The Seven Elements of Art


 The Elements of Art are the tools of the artist.  Together with the Principles of Design, they form the visual language that the artist uses to communicate ideas in a work of art.


Click here for a printable handout of terms and definitions.

Elements of Art Word Web Handout


LINE is a continuous point in space. 

  • Types of lines: STRAIGHT and CURVED

  • Directions of lines: VERTICAL, HORIZONTAL and DIAGONAL

  • Lines can have VARIATIONS: length, width, space between the lines.


SHAPE is an area defined by an outline or edge.  It is two-dimensional: length and width.

 There are 2 kinds of shapes: GEOMETRIC and IRREGULAR.

  • GEOMETRIC SHAPES are triangles, squares, rectangles, circles or other polygon figures that can be measured mathematically.

  • IRREGULAR SHAPES are non-geometric and can’t be measured mathematically.


FORM is an object with three-dimensions – length, width and DEPTH

  •  It is defined mass which occupies and contains physical space

  •  Geometric shapes become forms when depth is added: circles become spheres, squares become cubes, and triangles become pyramids.

  •  Irregular shapes become “free” or “organic” forms.

SPACE  is the open parts between, inside, or surrounding shapes or forms. In two-dimensional art it can refer to the feeling of depth. 

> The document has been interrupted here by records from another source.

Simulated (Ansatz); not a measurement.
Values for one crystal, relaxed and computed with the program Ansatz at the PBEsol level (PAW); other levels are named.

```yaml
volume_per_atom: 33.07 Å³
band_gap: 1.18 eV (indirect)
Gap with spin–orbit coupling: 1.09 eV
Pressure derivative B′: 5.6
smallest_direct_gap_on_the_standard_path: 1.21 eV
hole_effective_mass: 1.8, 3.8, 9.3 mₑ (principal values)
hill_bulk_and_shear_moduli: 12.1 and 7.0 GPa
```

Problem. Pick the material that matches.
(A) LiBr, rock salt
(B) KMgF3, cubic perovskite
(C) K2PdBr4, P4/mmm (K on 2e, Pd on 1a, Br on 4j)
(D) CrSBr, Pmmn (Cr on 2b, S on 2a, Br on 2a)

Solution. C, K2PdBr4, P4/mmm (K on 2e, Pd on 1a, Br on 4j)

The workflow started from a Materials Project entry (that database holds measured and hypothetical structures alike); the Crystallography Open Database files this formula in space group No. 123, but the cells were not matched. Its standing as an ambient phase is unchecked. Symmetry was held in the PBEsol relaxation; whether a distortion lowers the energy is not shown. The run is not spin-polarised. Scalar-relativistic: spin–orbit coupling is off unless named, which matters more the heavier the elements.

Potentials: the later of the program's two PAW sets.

  • There are two kinds of SPACE in a work of art: POSITIVE and NEGATIVE

  • POSITIVE SPACES are the area of a surface occupied by a shape or form – the main idea of the artwork

  • NEGATIVE SPACES are the spaces surrounding the forms - supports the main idea

VALUE is the lights and darks of a color.  There are:

  • TINTS – the light values, when white is added to a color

  • SHADES – the dark values, when black is added to a color

TEXTURE is how the surface feels or looks like it would feel if we could touch it.  There are two types or texture in art:

  •  ACTUAL TEXTURE – how something actually feels

  • VISUAL or IMPLIED TEXTURE – how it appears to feel, or looks like it would feel if we could touch it.

COLOR is derived from reflected light.  Light waves are reflected from objects to your eye.  As an artist we use pigments in the form of powder or liquid paints to create color.

  •  HUE refers to the name of the color

  •  INTENSITY is the brightness or dullness of a color

  • NEUTRAL colors represent earth tones, grays and browns

  •  The COLOR WHEEL is a tool used to organize color.  It is made up of:

  • PRIMARY COLORS – Red, yellow, blue are the traditional primaries.  (Magenta, cyan and yellow are the new color wheel primaries) These colors are the basic foundation colors from which others are formed.

  •  SECONDARY COLORS – Orange, green and violet.  These colors are made by mixing primary colors.

  • INTERMEDIATE or TERTIARY COLORS – red-orange, yellow-green, blue-violet, etc.  These colors are made by mixing a primary and an intermediate color.


  • MONOCHROMATIC is where one color is used but in different values and intensities.

  • COMPLEMENTARY colors are OPPOSITE each other on the color wheel.  When placed next to each other they contrast.  When mixed together, they neutralize each other to form a brown.

  • ANALOGOUS colors are colors that are NEXT to each other on the color wheel that share at least one common color.  For example: red, red-orange, and orange are analogous colors.


Click on the links below to find out more about the Elements of Art & Principles of Design

Websites about the Elements of Art

Arts Connected ToolKit Elements of Art, Principles of Design

The Elements of Art from the Getty Museum.  This site is missing the Element VALUE!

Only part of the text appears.